1

I've just stumbled across something that makes no sense to me. Where I work, we have a number of Python CGI webpages (just a simple Apache server setup, not running Django / Turbogears or the like) and I've been getting a bit frustrated with how long it takes the scripts to run. I chucked lots of time.time() calls and thought I'd identified the bottleneck as the import of sqlalchemy (though I now think it's probably "any big module" so the sqlalchemy tag is perhaps misplaced).
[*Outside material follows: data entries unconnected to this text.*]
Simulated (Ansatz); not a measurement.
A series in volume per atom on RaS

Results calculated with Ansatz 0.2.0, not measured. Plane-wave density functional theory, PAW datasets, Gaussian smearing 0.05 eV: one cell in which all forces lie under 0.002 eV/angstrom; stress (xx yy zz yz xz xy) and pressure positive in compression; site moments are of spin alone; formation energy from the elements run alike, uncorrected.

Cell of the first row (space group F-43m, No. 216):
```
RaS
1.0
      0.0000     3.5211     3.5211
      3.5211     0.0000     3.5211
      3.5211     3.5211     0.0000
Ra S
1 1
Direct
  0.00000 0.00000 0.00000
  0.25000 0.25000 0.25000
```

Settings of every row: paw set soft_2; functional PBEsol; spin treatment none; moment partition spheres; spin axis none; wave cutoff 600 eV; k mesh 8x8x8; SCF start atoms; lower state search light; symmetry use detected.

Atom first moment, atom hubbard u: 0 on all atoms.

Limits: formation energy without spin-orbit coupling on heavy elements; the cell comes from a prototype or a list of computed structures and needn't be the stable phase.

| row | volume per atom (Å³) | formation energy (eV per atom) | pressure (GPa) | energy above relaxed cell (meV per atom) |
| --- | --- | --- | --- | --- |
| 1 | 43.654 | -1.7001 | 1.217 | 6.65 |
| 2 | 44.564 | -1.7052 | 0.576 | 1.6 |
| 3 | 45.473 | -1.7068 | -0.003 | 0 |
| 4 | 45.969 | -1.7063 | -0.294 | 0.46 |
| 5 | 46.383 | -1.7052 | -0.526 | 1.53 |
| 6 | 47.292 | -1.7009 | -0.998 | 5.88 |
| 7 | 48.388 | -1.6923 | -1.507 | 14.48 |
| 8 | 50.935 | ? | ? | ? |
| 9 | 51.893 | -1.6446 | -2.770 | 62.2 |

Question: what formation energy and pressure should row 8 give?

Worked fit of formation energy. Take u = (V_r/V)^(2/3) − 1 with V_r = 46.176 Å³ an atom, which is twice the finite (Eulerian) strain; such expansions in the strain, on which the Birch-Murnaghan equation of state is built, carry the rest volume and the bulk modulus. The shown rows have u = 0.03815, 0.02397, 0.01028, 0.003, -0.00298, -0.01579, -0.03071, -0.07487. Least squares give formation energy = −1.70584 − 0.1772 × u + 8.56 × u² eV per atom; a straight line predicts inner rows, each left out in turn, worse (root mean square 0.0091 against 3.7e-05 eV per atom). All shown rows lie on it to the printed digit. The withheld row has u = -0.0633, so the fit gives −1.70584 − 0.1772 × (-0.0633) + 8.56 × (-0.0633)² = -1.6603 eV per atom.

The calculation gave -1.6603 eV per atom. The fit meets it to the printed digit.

So, after trying various different things, I ended up with this example, (assume the file's called 'test.py')

#!/usr/bin/python

import time
t1 = time.time()
import sqlalchemy
print time.time() - t1

If I run test.py at the command prompt (by setting it executable), it typically shows about 0.7 seconds (+/- 0.1 seconds) for that import statement.

But, if I call

python -c "execfile('test.py')"

I get a speed up of about a factor of 10

So I thought I'd wrap some of my python CGI scripts with a little tcsh script that calls

python -c "execfile('mypythoncgiscript.py')"

and I get speed-ups typically about a factor of 2-3, and, importantly, the data returned is still correct.

With a cpu-heavy rather than import-heavy script, e.g:

t1 = time().time()
a = 0
for i in xrange(10000000):
    a += 1
print time.time() - t1

I get a very slight slowdown using execfile, which is what I would have expected from the slight execfile overhead.

Does anyone know what's going on here? Can anyone reproduce similar speed differences or is my setup broken in a way that execfile somehow fixes? I thought imports behaved slightly differently within execfile (or at least, aren't necessarily visible once you've left the execfile statement) but I'm surprised by such a large difference in speed.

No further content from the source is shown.